Letter: Masculinity and the marathon bombing

We all have been deeply affected by the horrible bombings during the marathon and the unbearable damage to many families and friends. I have noticed in all the media coverage and discussions over the past few weeks that much has been said about the ethnic and religious backgrounds of the two bombers, but nothing has been said about the fact that they are men—young men. I know that sounds like stating the obvious, but I think it’s something we should not overlook. Those of us who want to change the conditions that cause these kinds of actions need to look at why so many bombers are men.

It has been said that most violence worldwide is done by men. Why is that? Men can best answer that question but from my perspective, we need to look at how men are conditioned in our society not to show fear or vulnerability. Boys often keep to themselves because of competition and embarrassment about getting close to other boys. Men experience or witness violence towards them from very early ages on the street or as part of military training without anyone saying that it’s wrong or giving them a chance to talk about it. They may feel angry about how they are treated but there is no space for that anger to come out. The isolation and anger become igniting factors for violent actions such as the marathon bombings.

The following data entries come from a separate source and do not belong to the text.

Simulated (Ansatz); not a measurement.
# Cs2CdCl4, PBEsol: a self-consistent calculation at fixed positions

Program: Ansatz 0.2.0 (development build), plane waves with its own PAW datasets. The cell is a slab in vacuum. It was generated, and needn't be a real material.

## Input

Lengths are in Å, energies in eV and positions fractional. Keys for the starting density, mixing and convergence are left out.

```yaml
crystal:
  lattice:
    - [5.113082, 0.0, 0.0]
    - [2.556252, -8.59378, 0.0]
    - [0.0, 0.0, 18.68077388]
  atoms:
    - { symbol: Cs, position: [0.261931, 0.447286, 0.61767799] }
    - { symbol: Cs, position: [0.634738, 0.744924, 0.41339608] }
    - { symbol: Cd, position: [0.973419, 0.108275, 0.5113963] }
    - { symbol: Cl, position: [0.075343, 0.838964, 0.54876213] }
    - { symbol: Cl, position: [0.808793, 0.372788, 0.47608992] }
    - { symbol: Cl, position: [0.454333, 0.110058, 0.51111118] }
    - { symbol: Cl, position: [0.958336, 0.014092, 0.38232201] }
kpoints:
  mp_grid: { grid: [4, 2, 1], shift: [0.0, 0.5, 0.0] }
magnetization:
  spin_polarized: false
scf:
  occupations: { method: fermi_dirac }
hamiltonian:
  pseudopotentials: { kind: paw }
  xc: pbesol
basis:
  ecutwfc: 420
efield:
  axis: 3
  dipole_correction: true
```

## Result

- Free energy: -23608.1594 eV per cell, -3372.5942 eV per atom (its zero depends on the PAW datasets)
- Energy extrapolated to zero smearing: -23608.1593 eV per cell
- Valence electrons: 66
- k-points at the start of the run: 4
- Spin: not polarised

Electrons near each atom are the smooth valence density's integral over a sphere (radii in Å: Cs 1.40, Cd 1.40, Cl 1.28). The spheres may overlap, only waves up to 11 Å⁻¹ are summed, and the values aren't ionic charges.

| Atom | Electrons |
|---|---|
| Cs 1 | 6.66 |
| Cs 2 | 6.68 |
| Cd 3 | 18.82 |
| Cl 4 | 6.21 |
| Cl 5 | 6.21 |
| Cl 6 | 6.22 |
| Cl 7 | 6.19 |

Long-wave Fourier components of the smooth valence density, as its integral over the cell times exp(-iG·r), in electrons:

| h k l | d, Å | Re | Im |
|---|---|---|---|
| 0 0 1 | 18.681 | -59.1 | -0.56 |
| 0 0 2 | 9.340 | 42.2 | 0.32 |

As a society, we can do better. We can’t continue to leave boys and men in situations where they feel the pressure to be tough, are angry about their circumstances, and are left alone to handle them.  The men and boys in our lives need us all to get in close, to listen to them about any pressures or concerns, give them a chance to express their feelings and make sure they know they are not alone. If we can take the time to do that now, we may avert more violence in the future.